From the tour de force of A Few Good Men in 1992 (“You can’t handle the truth!”) to the winning Charlie Wilson’s War in 2007, Aaron Sorkin’s sparkling dialogue and intelligent characters provide (all too rare) beacons of brilliance among the parade of dross that is most commercial cinema.
And that doesn’t count his contribution to television. I’m one of those people who love “The West Wing” so much that I wish I could simply mainline it direct into a vein, so a new Sorkin script of any description is an event.
Torn from the blogs (and a best-selling book by Ben Mezrich), The Social Network is the heavily mythologised story of the invention of Facebook and the legal tussles over the plentiful spoils. Sorkin is in his element, here: He doesn’t write action or gun-battles, he writes smart, literate people arguing over ideas and it’s an unending pleasure.
It really helps that his script is supported by able direction from David “Fight Club” Fincher who propels the story forward at blistering pace. Hugely entertaining, but with less insight into the modern world of virtual communities and social media than one might have hoped. Perhaps that film is still to come from somewhere.
The latest in a string of Auckland-produced Kiwi indies opens on Thursday: Matariki is a brave multi-character drama set in a self-consciously multi-cultural South Auckland. When a League star (Mark Ruka) is beaten up trying to save a stranger from a gang hiding, the ripples spread out to affect plenty of people including the star’s brother, the brother’s boyfriend (co-writer Iaheto Ah Hi), the star’s cop wife (Sara Wiseman), etc.

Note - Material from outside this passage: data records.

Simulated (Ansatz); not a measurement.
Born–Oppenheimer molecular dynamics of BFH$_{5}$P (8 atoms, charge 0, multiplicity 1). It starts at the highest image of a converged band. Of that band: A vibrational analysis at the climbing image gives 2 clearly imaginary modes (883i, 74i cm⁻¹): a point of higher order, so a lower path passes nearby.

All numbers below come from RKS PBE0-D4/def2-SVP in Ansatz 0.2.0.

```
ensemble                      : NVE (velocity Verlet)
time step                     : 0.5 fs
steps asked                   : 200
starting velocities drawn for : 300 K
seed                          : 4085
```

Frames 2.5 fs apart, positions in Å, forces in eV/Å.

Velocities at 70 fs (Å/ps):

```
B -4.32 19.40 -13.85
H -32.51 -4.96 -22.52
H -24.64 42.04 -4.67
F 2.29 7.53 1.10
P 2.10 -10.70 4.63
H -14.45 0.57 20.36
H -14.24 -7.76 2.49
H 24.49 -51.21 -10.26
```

The model for this sort of thing is the great Lantana (from Australia nearly ten years ago) and it’s a brave structure to attempt. Matariki falls into a few of the traps (it’s heavily contrived at times) but it has a big heart which it wears proudly on its sleeve.
The Ghost Writer turned out to be an entertaining watch, despite the plentiful holes in the plot and the rushed denouement. Ewan McGregor plays a hack specialising in ghosting celebrity autobiographies. He gets the chance of a lifetime when the Blair-like former Prime Minister (Pierce Brosnan) needs help with his manuscript — turns out the previous ghost writer threw himself off a ferry. Soon, the conspiracy theories escalate and so does the paranoia. Fun and games, well manipulated by director Roman Polanski.
There was a disappointing turnout for the Saturday afternoon screening of Ladies & Gentlemen: The Rolling Stones, a restored digital presentation of rarely seen concert footage from 1972. Perhaps the “event” pricing of $25 a ticket put off the casual buyer, or maybe audiences aren’t yet aware that the digital projectors at Readings (and soon the Embassy) are going to be screening more than just, what’s the word, films.
In any case, you all missed a fascinating historical artefact. The performance was lively and rough around the edges, Jagger’s anatomically improbable codpiece was distracting and (like almost all Stones movies) there wasn’t enough Charlie Watts.
Printed in Wellington’s Capital Times on Wednesday 17 November, 2010.